Banu Mushtaq Becomes First Kannada Author to Win International Booker Prize

In a historic first for Kannada literature, writer, lawyer, and activist Banu Mushtaq was awarded the prestigious International Booker Prize on Tuesday for her short story collection Heart Lamp. She shares the £50,000 (approx. ₹56 lakh) award with translator Deepa Bhasthi.
Bengaluru: In a historic first for Kannada literature, writer, lawyer, and activist Banu Mushtaq was awarded the prestigious International Booker Prize on Tuesday for her short story collection Heart Lamp. She shares the £50,000 (approx. ₹56 lakh) award with translator Deepa Bhasthi.
Mushtaq, 77, is the first author writing in Kannada to receive the global honour, which celebrates works of fiction translated into English. The prize was announced at a ceremony at the Tate Modern gallery in London.

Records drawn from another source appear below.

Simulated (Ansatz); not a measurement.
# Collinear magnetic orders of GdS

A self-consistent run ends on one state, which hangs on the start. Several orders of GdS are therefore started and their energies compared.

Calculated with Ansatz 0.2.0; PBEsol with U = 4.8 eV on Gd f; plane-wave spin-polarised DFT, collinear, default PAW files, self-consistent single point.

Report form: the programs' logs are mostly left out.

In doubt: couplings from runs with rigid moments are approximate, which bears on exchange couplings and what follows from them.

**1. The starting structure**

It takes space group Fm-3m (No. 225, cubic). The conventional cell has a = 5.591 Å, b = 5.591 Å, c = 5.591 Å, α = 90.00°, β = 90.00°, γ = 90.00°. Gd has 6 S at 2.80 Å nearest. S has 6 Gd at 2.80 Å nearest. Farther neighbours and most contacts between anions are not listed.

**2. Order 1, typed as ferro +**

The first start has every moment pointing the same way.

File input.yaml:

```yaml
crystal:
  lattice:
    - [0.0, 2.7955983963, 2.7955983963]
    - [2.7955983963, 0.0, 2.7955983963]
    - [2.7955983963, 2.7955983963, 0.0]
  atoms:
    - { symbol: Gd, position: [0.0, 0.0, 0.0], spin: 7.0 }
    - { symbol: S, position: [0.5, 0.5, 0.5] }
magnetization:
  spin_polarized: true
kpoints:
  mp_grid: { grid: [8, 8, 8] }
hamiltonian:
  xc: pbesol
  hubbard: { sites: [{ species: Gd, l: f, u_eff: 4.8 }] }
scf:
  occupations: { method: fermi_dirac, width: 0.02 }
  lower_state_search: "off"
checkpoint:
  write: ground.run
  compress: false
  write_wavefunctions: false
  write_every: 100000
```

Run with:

“This moment feels like a thousand fireflies lighting a single sky—brief, brilliant and utterly collective. I accept this great honour not as an individual but as a voice raised in chorus with so many others,” Mushtaq said, as quoted by AFP.
Deepa Bhasthi, who also helped curate the collection, was recognised equally for her “radical” translation. Max Porter, chair of the judging panel, described Heart Lamp as “something genuinely new for English readers,” noting that the translation “ruffles language” and broadens the contours of contemporary English.
A Voice for Women and the Marginalised
Set in the Muslim communities of southern India, the twelve stories in Heart Lamp, written between 1990 and 2023, explore the complex lives of women and girls, often under the weight of religion, patriarchy, and politics.
“My stories are about women—how religion, society, and politics demand unquestioning obedience from them, and in doing so, inflict inhumane cruelty upon them, turning them into mere subordinates,” Mushtaq said in her acceptance speech.
About the Author
Born and raised in Hassan district of Karnataka, Mushtaq’s literary journey began early. Enrolled at a Kannada-medium missionary school in Shivamogga at age eight, she began writing just days after joining. Over her decades-long career, she has written in Kannada and also been published in Urdu, Tamil, Hindi, and Malayalam.
Mushtaq worked briefly as a reporter for Lankesh Patrike and at All India Radio in Bengaluru. A longtime social activist, she faced a three-month social boycott in her hometown for advocating Muslim women’s right to enter mosques. In the early 2000s, she was active in protests led by the Komu Souhardha Vedike against restrictions on Muslim access to the syncretic shrine at Baba Budangiri in Chikmagalur.
She has previously received the Karnataka Sahitya Academy Award, the Daana Chintamani Attimabbe Award, and the 2024 PEN English Translate Award.